API Documentation

class Dataset(dataset_path: str, *, gps_coordinates: str | list | tuple = (0, 0), depth: str | int = 0, timezone: str | None = None, owner_group: str | None = None, original_folder: str | None = None, local: bool = True)

Super class used to create dataset compatible with the rest of the package.

A dataset is a set of audio files located in a folder whose name is the dataset name. The files must be in the raw/audio/original`subfolder. and be alongside a `timestamp.csv file, which includes the name of the file and the associated timestamp, in the %Y-%m-%dT%H:%M:%S.%fZ strftime format.

This file can be created using the OSmOSE.write_timestamp function.

__init__(dataset_path: str, *, gps_coordinates: str | list | tuple = (0, 0), depth: str | int = 0, timezone: str | None = None, owner_group: str | None = None, original_folder: str | None = None, local: bool = True) None

Instanciate the dataset with at least its path.

Parameters

dataset_pathstr

The absolute path to the dataset folder. The last folder in the path will be considered as the name of the dataset.

gps_coordinatesstr or list or Tuple, optional, keyword-only

The GPS coordinates of the listening location. If it is of type str, it must be the name of a csv file located in data/auxiliary, otherwise a list or a tuple with the first element being the latitude coordinates and second the longitude coordinates.

owner_groupstr, optional, keyword-only

The name of the group using the OsmOSE package. All files created using this dataset will be accessible by the osmose group. Will not work on Windows.

original_folderstr, optional, keyword-only

The path to the folder containing the original audio files. It can be set right away, passed in the build() function or automatically detected.

Example

>>> from pathlib import Path
>>> from OSmOSE import Dataset
>>> dataset = Dataset(Path("home","user","my_dataset"), coordinates = [49.2, -5], owner_group = "gosmose")
property name

str: The Dataset name. It is readonly.

property path

Path: The Dataset path. It is readonly.

property original_folder

Path: The folder containing the original audio file.

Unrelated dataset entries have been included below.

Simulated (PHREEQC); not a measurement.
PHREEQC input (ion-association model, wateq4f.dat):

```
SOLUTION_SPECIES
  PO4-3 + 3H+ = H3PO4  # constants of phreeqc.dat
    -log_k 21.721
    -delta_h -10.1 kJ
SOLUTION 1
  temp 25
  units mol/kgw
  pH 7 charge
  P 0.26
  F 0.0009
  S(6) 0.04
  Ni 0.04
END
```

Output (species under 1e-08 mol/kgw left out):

property gps_coordinates: Tuple[float, float] | Tuple[Tuple[float, float], Tuple[float, float]]

The GPS coordinates of the listening location. First element is latitude, second is longitude.

GPS coordinates are used to localize the dataset and required for some utilities, like the weather and environment utility.

Parameter

coordinates: str or list or tuple

If the coordinates are a string, it must be the name of a csv file located in data/auxiliary/instrument/, containing two columns: ‘lat’ and ‘lon’ Else, they can be either a list or a tuple of two float, the first being the latitude and second the longitude; or a list or a tuple containing two lists or tuples respectively of floats. In this case, the coordinates are not treated as a point but as an area.

Returns

The GPS coordinates as a tuple.

property depth: int

The depth of the hydrophone, in meter.

Parameter

depth: str or int

If the depth is a string, it must be the name of a csv file located in data/auxiliary/instrument/, containing at least a column ‘depth’

Returns

The depth as an int.

property owner_group: str

str: The Unix group able to interact with the dataset.

build(*, original_folder: str | None = None, owner_group: str | None = None, date_template: str = '%Y-%m-%dT%H:%M:%S.%f%z', auto_normalization: bool = False, force_upload: bool = False, number_test_bad_files: int = 1, dico_aux_substring: dict = {'environment': ['insitu'], 'instrument': ['depth', 'gps']}) None

Set up the architecture of the dataset.

The following operations will be performed on the dataset. None of them are destructive:
  • open and read the header of audio files located in raw/audio/original/.

  • rename files containing illegal characters.

  • generate some stastics regarding the files and dataset durations.

  • write the raw/metadata.csv file.

  • Identify and record files with anomalies (short duration, unreadable header…).

  • Set the permission of the dataset to the osmose group.

Parameters

original_folder: str, optional, keyword-only

The name of the folder containing the original audio file. It is named “original” by convention. If none is passed, the program expects to find either only one folder in the dataset audio folder, or a folder named original

owner_group: str, optional, keyword_only

The name of the group using the osmose dataset. It will have all permissions over the dataset.

date_template: str, optional, keyword_only

the date template in strftime format. For example, 2017/02/24 has the template %Y/%m/%d. It is used to generate automatically the timestamp.csv file. Alternatively, you can call the script to create the timestamp file first. If no template is provided, will assume that the file already exists. In future versions, the template will be guessed automatically. For more information on strftime template, see https://strftime.org/.

auto_normalization: bool, optional, keyword_only

If true, automatically normalize audio files if the data would cause issues downstream. The default is False.

force_upload: bool, optional, keyword_only

If true, ignore the file anomalies and build the dataset anyway. The default is False.

Returns

dataset: Dataset

The dataset object.

Example

>>> from pathlib import Path
>>> from OSmOSE import Dataset
>>> dataset = Dataset(Path("home","user","my_dataset"))
>>> dataset.build()

DONE ! your dataset is on OSmOSE platform !